All of this probably looks just fine when it comes to cost reduction. For employees it's disastrous, leaving more people near the breadline, working erratic shifts that turn the word "flexible" into an Orwellian euphemism.

But what bothers me most about this trend is the attitude which it implies. Part-time, irregular shift work gets people on the floor when you need them, sure. It also guarantees partial commitment and erratic engagement. Fundamentally, scheduling people like this treats them as a cost, not a resource. It ensures that they'll turn up but not that they will tune in.

Every company head I talk to complains about their workforce: They're not smart enough, energetic enough, they never have ideas, just complaints. But what do they expect when they schedule people like widgets? Treat people like machines and they'll behave like machines: Doing the work but offering nothing in terms of creativity, imagination, innovation.

When I read about companies like Jamba Juice (JMBA) that uses software to schedule people into 15-minute increments so that they aren't paying for a minute extra, I recognize a company that has completely lost the plot. Want a friendly face behind your juice bar? Give your workforce something to smile about. Want new ideas about how to delight your customers? Then treat the people who deal with them like people.
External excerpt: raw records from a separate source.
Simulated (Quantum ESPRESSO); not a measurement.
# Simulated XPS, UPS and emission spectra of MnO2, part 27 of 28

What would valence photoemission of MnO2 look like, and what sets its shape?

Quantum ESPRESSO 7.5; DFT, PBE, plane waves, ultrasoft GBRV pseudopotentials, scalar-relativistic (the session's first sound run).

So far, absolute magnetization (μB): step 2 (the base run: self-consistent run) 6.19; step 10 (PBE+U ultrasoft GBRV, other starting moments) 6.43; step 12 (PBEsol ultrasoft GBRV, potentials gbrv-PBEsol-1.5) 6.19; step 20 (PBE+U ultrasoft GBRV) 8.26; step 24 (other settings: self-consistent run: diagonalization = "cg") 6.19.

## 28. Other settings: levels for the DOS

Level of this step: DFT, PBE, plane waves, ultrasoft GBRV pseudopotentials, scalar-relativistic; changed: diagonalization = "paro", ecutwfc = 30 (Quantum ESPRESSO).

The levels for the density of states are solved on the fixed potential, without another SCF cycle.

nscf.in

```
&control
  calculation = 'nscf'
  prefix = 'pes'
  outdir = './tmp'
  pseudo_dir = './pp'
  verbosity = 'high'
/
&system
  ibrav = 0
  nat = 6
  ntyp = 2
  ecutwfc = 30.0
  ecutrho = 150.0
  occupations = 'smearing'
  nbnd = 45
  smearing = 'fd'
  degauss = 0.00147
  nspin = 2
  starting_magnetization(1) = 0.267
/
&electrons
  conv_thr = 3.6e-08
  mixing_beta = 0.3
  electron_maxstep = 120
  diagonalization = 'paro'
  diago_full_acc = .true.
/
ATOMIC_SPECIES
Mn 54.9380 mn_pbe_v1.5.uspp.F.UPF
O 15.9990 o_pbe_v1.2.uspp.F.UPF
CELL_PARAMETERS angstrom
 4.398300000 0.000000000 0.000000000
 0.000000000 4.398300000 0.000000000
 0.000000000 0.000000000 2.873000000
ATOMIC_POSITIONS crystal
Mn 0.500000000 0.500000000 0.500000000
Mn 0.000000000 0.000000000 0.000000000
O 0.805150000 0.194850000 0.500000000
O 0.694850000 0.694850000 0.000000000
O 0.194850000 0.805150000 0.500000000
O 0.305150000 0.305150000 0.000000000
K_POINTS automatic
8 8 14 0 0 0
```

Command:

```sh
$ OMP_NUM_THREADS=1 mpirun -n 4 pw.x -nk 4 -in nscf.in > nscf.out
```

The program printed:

I'm sure the retailers like Express, Fresh 'n' Easy, Bed, Bath and beyond, Nine West and Abercrombie & Fitch think they're being terribly clever when they so minutely schedule their shopfloor employees. That's because they're in their full-time offices, staring at screens. What they don't see is what I see every time I enter one of these stores: Staff that couldn't care less what happens to products, that never lifts a finger to help customers, that exudes anger and resentment and create a miserable, ugly experience. After a century of management research, we know better than this. We just apparently don't do better than this.